“ʻOhana ʻike means knowledge of the family. So the purpose of the program is to engage ʻohana, engage families, in the college planning process. Our goal for each child is that each child enrolls in a post-high institution of their choosing,” said program manger Andrea Dias.
The ʻOhana ʻIke program currently serves students at Nānākuli High and Intermediate School as part of Kamehameha Schools’ Ka Pua Initiative. Hawaiian culture is used to carry ‘ohana through the multiyear journey.
“So we bridge the steps of building a waʻa, building a canoe to college and career readiness from the seventh through the twelfth grade. So a seventh grader, we start with again the metaphor of building a waʻa. So doing goal setting, doing visioning with families. And then for a twelfth grade, itʻs really about the launching of the canoe. Itʻs about finishing the college application process, financial aid. So getting specific steps completed so that actually put their waʻa in the water,” explained Andrea.
By participating in the ʻOhana ʻIke program, Jahnna Kahele is now taking the steps to turn her dreams of attending college into reality.
“One day I hope to come back to the Leeward coast and be a teacher. And give back to the community. And I think itʻs important that if thatʻs where you came from and thatʻs who got you here today, then itʻs good to give back. Itʻs better to give than to receive,” said Jahnna Kahele, a sophomore student at Nānākuli High and Intermediate School.

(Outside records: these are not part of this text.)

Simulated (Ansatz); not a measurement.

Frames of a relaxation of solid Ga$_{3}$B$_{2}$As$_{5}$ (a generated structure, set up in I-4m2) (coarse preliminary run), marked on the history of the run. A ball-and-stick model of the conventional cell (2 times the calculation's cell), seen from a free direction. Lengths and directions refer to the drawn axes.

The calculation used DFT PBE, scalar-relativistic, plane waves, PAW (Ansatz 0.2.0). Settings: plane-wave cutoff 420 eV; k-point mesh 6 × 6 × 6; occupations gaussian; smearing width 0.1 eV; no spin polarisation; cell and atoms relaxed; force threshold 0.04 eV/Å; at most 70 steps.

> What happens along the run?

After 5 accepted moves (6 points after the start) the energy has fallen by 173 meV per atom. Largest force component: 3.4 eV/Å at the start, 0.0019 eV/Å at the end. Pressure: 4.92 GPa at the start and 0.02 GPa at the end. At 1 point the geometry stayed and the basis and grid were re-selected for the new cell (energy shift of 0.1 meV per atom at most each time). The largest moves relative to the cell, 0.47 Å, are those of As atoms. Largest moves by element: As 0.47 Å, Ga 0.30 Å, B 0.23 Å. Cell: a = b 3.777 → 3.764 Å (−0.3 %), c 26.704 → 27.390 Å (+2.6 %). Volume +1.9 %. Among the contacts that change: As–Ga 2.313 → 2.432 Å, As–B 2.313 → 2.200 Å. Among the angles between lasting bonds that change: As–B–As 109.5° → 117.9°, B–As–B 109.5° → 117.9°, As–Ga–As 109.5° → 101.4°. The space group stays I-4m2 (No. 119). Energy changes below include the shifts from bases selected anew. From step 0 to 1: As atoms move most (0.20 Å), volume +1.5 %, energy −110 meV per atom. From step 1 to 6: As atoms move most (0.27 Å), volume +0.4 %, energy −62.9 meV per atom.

When describing Jahnna, Andrea said, “What I see with Jahnna is, sheʻs a young woman who has this character that really, I think, can be that change agent to demystify a lot of stereotypes that people have about people who live on the coast. And she has strong character and wants to be an example that she wants to go to college, and she will go to college.”
“My favorite thing that I learned was when they said that it takes a village to raise one kid. You can’t do it on your own. You have to have support from your family, your friend, your community. And just learning from your past helps you in your present and prepares you for your future,” said Jahnna.
This collective support extends to the students’ ‘ohana who play a critical role in future success.
“Well these students will be first-generation college students. So their mākua, their parents will need that kind of one-to-one support. We know that a lot of families get overwhelmed with the college planning process. There’s a lot of information involved, so we want to make sure families know we are here to kākoʻo, to support them on that journey,” remarked Andrea.